Apache Airflow: DAGs, Operators, and Scheduling

Apache Airflow: Building Production-Grade DAGs

Apache Airflow is the industry-standard open-source workflow orchestration platform for programmatically authoring, scheduling, and monitoring data pipelines. Originally developed at Airbnb in 2014, Airflow has become the backbone of data infrastructure at thousands of organizations.

Why Airflow Dominates Data Orchestration

Core Innovation:

Treats workflows as code — Python-defined DAGs
Encodes dependencies, scheduling, retry logic, and alerting
Python-native authoring model leverages the full Python ecosystem

Key Capabilities:

Task dependencies — branching and joining workflows
Cross-task data passing — via XComs
Scheduling — time-based and event-driven
Distributed execution — across a worker pool
Production-grade UI — monitoring and manual intervention

Key Insight: Unlike cron-based scheduling or custom orchestration scripts, Airflow provides a rich set of primitives for expressing complex workflow logic.

Architecture Diagram

A DAG is a finite directed graph with no directed cycles. In workflow orchestration, a DAG represents a collection of tasks with dependencies: each node is a task, and each directed edge represents a dependency (upstream -> downstream). The acyclic property guarantees that the workflow has a well-defined execution order. For a DAG with n tasks and e edges, topological sort produces a valid execution sequence in O(n + e) time.

An operator is an atomic unit of work in Airflow. Each operator encapsulates a single task — executing a bash command, running a Python function, submitting a Spark job, or querying a database. Operators are stateless, composable, and idempotent by design. Airflow provides 100+ built-in operators and supports custom operators via the BaseOperator class.

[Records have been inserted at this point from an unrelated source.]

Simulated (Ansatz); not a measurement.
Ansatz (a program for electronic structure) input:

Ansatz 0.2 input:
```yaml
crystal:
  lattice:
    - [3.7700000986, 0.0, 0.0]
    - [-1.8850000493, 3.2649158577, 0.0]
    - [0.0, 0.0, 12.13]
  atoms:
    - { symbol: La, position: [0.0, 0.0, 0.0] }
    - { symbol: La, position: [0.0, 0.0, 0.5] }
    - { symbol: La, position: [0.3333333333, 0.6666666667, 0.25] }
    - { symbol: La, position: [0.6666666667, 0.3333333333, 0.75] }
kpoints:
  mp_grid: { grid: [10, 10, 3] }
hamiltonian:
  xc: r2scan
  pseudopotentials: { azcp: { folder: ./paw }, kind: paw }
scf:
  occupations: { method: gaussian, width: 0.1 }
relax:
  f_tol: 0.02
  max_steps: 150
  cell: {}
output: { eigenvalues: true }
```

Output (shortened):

A sensor is a special operator that polls an external system until a condition is met (e.g., a file arrives in S3, a database table is created, an API returns a 200 status). Sensors are designed for event-driven workflows where tasks must wait for external triggers before proceeding. Sensors implement the poke() method, which returns True when the condition is satisfied.

DAG Scheduling Frequency

The scheduling interval is defined by schedule_interval (Airflow 1.x) or schedule (Airflow 2.x using Timetables). For a DAG with schedule_interval @daily, the execution date is T-1 (the DAGrun covers the period [T-1, T]). The catchup parameter controls whether historical DAGruns are backfilled. Total DAGruns to execute = (current_date - start_date) / schedule_interval.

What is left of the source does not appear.